PPP chairman Bilawal Bhutto-Zardari (L), JUI-F Chief Maulana Fazlur Rehman, and the Vice-President of PML-N Maryam Nawaz addressing a press briefing of the Pakistan Democratic Movement (PDM). Photo: File.
  • PPP's Nayyar Bukhari says PPP will not leave the PDM.
  • Says it was Bilawal Bhutto who initiated the PDM, so why would the party leave the PDM.
  • Says whatever PPP's Central Executive Committee (CEC) will decide about the resignations on April 4 will be final.


The Pakistan People’s Party (PPP) will not leave the Pakistan Democratic Movement (PDM) since it was the PPP that initiated the movement, said a senior PPP leader.

“Who laid down the basis for the PDM?” Nayyar Hussain Bukhari, former senator and leader of the PPP, told Geo.tv, “Who gave it a platform? Who initiated the PDM? The chairman of the PPP [Bilawal Bhutto Zardari] did. So why will we leave the movement?”

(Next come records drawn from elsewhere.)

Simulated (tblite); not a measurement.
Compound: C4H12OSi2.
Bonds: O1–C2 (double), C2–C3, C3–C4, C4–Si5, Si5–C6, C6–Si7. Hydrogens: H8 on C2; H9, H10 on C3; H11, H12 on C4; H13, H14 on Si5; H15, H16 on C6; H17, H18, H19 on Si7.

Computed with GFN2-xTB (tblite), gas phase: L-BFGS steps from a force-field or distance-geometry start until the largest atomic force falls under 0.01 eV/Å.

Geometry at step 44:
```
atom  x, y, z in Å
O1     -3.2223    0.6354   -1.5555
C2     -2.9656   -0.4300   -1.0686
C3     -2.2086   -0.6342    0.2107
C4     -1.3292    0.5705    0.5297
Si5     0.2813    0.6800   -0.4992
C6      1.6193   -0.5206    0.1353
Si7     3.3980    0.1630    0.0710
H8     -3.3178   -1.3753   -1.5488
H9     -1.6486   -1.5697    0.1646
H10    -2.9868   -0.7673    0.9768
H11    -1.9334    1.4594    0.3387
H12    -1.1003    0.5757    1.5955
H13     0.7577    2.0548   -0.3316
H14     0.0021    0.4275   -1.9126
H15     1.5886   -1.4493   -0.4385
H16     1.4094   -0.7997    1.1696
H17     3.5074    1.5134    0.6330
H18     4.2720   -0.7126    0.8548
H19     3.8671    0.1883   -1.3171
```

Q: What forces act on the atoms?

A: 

On Tuesday, the Pakistan Democratic Movement, an opposition alliance of 10 political parties, met in Islamabad to finalise their anti-government strategy. While two parties – the Pakistan Muslim League-N and the Jamiat Ulema-e Islam- F - insisted that the opposition leaders quit the national and provincial assemblies before marching to the capital city, the Pakistan People’s Party, the second-largest party in the alliance, disagreed.

The PPP has now left the decision to its Central Executive Committee (CEC), which will meet on April 4.

“Whatever the CEC decided about resignations will be final,” said Bukhari. “Even in the last PDM meeting, the chairman of PPP said that he alone cannot make the decision and neither can he overrule the verdict of the CEC.”

It is unclear if in the past the party’s CEC has ever gone against the decision of the chairman.

However, Bukhari added that when the date of the long march was announced in February by the alliance, the march was “not clubbed together” with the resignations of lawmakers.

“The PDM was to make all decisions by consensus, there is no mention of decisions by only the majority,” Bukhari added.

He also argued that had the PDM not agreed to PPP’s suggestion to contest the Senate polls, the ruling party and its allies would have had 2/3rd majority today in the upper house.

“Then they [the government] could have done whatever they wanted to with the 18th amendment,” the PPP leader said, “They could have even brought in a presidential form of government if they wanted to.”